A lot of students in California community colleges are hoping to prepare for a four-year college. What are you hearing from the four-year institutions? Are they at ease with you dropping the requirement? Or would they then make the students take the same algebra course they’re not taking at community college?
This question is being raised at all levels of higher education — the university level as well as the community college level. There’s a great body of research that’s informing this discussion, much of it coming from some of our top universities, like the Dana Center at the University of Texas, or the Carnegie Foundation. So there’s a lot of research behind this and I think more and more of our public and private university partners are delving into this question of what is the right level of math depending on which major a student is pursuing.
Look. We get transfer students from community colleges at my university all the time. They do not and should not get a free pass on courses that our full four year students have to take — we don’t set standards arbitrarily. They need to take certain lower level courses because they’ll need those skills in upper level courses. If the community colleges set lower standards, it just means that they’ll have wasted two years as the four year colleges tell all those students entering in their third year that sorry, you have to go back and take all these courses your CC decided were unnecessary.
In a perfect world, students would learn algebra in high school; students who struggled or were not mature enough to engage in disciplined learning (which is a real problem) would attend a CC to get the prep they missed in high school, and the four year colleges would be able to assume a basic skill set on all entering students. If CCs are going to punt, what next? Do we just get unprepared students who enter college with 60 credits of unchallenging courses that do not prepare them all for the major curriculum?
And there are people writing about concepts of numeracy that may be different from what people have been teaching all this time. Do you have in mind a curriculum that would be more useful than intermediate algebra?
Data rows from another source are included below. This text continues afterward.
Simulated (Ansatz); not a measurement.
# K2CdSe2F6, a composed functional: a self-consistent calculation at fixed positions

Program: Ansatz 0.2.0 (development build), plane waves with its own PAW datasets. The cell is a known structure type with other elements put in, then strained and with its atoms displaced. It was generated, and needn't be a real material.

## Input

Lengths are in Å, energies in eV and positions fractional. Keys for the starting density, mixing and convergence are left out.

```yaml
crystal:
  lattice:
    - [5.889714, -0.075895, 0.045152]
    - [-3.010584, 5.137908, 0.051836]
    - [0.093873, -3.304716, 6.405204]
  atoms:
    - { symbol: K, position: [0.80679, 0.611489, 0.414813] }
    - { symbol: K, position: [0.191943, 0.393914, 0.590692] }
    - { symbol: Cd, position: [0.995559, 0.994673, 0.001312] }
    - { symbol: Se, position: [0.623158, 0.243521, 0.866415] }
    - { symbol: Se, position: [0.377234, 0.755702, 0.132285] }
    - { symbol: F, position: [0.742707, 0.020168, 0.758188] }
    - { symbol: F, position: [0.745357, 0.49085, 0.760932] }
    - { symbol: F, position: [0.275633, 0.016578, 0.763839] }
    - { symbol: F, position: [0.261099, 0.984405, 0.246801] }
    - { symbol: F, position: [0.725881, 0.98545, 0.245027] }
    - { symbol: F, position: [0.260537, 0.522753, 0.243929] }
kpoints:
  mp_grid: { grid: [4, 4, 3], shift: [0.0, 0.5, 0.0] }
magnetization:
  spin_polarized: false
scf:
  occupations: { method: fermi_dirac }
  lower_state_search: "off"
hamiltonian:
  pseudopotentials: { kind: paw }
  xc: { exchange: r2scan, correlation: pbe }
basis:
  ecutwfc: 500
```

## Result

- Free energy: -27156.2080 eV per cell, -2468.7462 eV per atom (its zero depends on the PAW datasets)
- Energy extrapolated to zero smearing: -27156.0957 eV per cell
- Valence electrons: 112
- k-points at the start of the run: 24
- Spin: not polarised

We are piloting different math pathways within our community colleges. We’re working with our university partners at CSU and the UC, trying to ensure that we can align these courses to best prepare our students to succeed in majors. And if you think about it, you think about the use of statistics not only for a social science major but for every U.S. citizen. This is a skill that we should have all of our students have with them because this affects them in their daily life.
I kind of agree with this — I would like to see more statistics-literacy in the general public. But this is a proposal to increase the amount of math students should know, and I don’t know how you teach statistics to students who can’t comprehend algebra. Again, there seems to be a relevance argument lurking here — if statistics awareness is good for every U.S. citizen, how can you suggest that art majors have no need of algebra? I want to see some minimal expectations for numeracy and literacy, and we don’t get there by trying to second-guess whether a student will ever find a particular fundamental skill “useful”. You just don’t know.